This package contains the source code and two test applications for
DataSpaces run-time library, which is a flexible interaction and
coordination framework to support coupled applications.

DataSpaces is a distributed framework built on a dynamic set of nodes
of a HPC cluster, which implements a virtual shared-space abstraction
that can be accessed concurrently by all applications in a coupled
simulation workflow. The coupled applications can coordinate and
interact using DataSpaces by inserting and fetching scientific data
of interest through the distributed in-memory space.
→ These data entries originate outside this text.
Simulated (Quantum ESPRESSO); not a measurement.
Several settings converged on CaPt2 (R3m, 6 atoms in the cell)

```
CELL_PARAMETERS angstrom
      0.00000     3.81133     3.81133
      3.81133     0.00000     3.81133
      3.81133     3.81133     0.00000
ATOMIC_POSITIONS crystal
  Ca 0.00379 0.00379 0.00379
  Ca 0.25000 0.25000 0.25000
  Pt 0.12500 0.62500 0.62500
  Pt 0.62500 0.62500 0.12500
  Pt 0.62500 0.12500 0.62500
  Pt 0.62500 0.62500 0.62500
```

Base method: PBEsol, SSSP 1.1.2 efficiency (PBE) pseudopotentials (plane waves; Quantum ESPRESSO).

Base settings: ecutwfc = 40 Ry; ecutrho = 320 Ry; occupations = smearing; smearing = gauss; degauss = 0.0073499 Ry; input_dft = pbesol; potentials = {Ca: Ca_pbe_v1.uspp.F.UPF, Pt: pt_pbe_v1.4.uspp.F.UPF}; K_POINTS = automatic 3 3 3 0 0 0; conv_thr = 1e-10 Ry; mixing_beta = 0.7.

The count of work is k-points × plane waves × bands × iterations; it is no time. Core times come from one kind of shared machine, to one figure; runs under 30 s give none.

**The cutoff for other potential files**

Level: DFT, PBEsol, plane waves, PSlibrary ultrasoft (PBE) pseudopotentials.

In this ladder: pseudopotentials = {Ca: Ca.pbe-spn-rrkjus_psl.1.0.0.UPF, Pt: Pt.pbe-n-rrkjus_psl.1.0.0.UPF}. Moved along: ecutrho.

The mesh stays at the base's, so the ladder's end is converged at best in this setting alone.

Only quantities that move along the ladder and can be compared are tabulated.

DataSpaces provides a simple, yet powerful interface similar to the
tuple-space model, e.g., dspaces_put()/dspaces_get() to insert/retrieve data
objects into/from the virtual space.


Building and Installing DataSpaces
==================================

Please read the INSTALL file.


DataSpaces APIs
===============

Please read header files include/dataspaces.h and include/dimes_interface.h for
detailed API documentation. 


Test Applications
=================

We include two set of test code in the package. They are under tests directory.
The test is a simple workflow composed of two applications (a writer and a
reader), which interact through DataSpaces at runtime. The workflow works as
follow: the writer processes generates array of floating points number, obtain
the write lock, write it to the staging area, then release the write lock. The
reader processes first obtain the read lock, read data from the staging area, 
and release the read lock. This simple write/read data interaction can repeat
for a number of iterations defined by user.

The writer/reader programs are written in C and Fortran and are located in
C and Fortran directory respectively. The DataSpaces staging server code is
written in C and in C directory.

The test workflow include the following main source files:

        'tests/C/dataspaces_server.c': DataSpaces staging server
        'tests/C/test_writer.c' : writer application
        'tests/C/test_reader.c' : reader application
        'tests/Fortran/test_put.F90' : writer application
        'tests/Fortran/test_get.F90' : reader application


1. Building the example
------------------------

Under the tests directory (tests/C or tests/Fortran execute

        $ make

to create the following binary executables
'/tests/C/dataspaces_server',  '/tests/C/test_reader', 'tests/C/test_writer',
'tests/Fortran/test_put' and '/tests/Fortran/test_get'. Before running Fortran
test code, user needs to copy the staging server executable (dataspaces_server
) to Fortran directory. 


2. Preparing the configuration file for DataSpaces
---------------------------------------------------

User need to create a configuration file dataspaces.conf under C or Fortran
test directory. dataspaces.conf file should be edited according to the specific
requirements of the applications. A sample configuration file is included under
scripts/dataspaces.conf.

Please read the FAQ section on how to set the configuration parameters for
dataspaces.conf file.


3. How to run test workflow
---------------------------

In the scripts/fortran_test and scripts/c_test directory, we provide a number 
of PBS job script examples. These files should be modified according to
the specific workflow scenario and the system you plan to run DataSpaces.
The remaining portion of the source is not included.